Many of D’Angelo’s songs were anything but sanctified, and yet the glorious passion of gospel choruses often marked his vocals, while he brought other elements into his work, such as the booming, dense bass lines found in hip hop and the wily, agile improvisation of jazz. This ability to combine a range of techniques across the sacred-secular divide has been a vital recurrent feature in black music history.

Many of the artists who inspired D’Angelo also crossed that line in order to develop genres such as funk. James Brown, Sly and the Family Stone, and Graham Central Station are crucial in this respect. The soul legends Ray Charles, Curtis Mayfield, Al Green, the Staple Singers, Stevie Wonder, Carla Thomas, and Marvin Gaye kept a strong church fervour in their songs as they integrated Latin riffs, rock noise, symphonic scores, and psychedelic effects to make timeless music in the 1960s and 1970s.

In the decades before, several prominent jazz artists, from Mary Lou Williams and Max Roach to Shirley Scott and Charles Mingus, also drew on spirituals when essaying innovative approaches to composition and improvisation. Many significant contemporary players, as much as they recognise their influence, seek to find a new way of using sacred and secular traditions.

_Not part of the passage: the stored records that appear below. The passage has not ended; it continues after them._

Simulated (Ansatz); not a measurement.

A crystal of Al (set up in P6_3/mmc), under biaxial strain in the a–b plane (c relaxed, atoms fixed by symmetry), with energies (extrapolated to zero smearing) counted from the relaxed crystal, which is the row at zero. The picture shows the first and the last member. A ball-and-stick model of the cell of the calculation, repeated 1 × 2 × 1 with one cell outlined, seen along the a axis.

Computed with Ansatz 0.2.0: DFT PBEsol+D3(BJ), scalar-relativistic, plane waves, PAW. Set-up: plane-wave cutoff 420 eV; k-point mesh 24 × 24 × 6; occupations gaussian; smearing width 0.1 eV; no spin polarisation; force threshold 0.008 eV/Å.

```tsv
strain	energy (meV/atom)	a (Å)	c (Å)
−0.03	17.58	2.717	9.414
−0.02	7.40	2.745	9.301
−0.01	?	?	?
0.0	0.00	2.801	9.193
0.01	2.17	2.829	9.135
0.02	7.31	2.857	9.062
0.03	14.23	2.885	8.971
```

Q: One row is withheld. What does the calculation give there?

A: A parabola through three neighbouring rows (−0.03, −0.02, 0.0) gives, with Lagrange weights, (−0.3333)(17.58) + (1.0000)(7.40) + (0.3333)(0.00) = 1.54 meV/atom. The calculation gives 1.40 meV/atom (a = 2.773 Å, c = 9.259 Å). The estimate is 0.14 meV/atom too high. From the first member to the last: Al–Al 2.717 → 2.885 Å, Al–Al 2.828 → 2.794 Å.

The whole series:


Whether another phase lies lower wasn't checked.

In the past decade, the saxophonist James Brandon Lewis, the son of a Baptist minister, has been making highly original music, which is both emotionally engaging and structurally intriguing. He has sought to combine the shifting tonality of the Austrian modernist Arnold Schoenberg and the highly rhythmic patterns, known as “whooping”, that characterise the services that Dr Lewis attended as a child.

AlamyMembers of the Town Hall Gospel Choir perform during the annual Commonwealth Day Service at Westminster Abbey in March

“I was thinking of the music being like a sermon,” he says of the songs on his current album, Omni. “It has the feel of what we hear in a Baptist church. But I’m also using 12-tone systems that were developed by some of these great composers from the 20th century; so I suppose you could call it 12-tone gospel.”

The encounter of these two vocabularies is as meaningful as it is exciting, because it underlines the open-minded approach of the best creative artists who are intent on exploring as many different traditions as their muse dictates, whether the source in question is an experimental thinker in Europe or an impassioned preacher in black America. One is of no greater value than the other. The point is that each paradigm means something to Dr Lewis and enables him to craft a personal musical narrative.

In fact, one could call it the triumph of expression as well as execution. The humanist and socio-political subtext of Dr Lewis’s music, which makes resolute calls for knowledge of self, empathy, perseverance, and compassion, conveys his world-view and steadfast convictions, as well as the extensive musical knowledge on which he can draw.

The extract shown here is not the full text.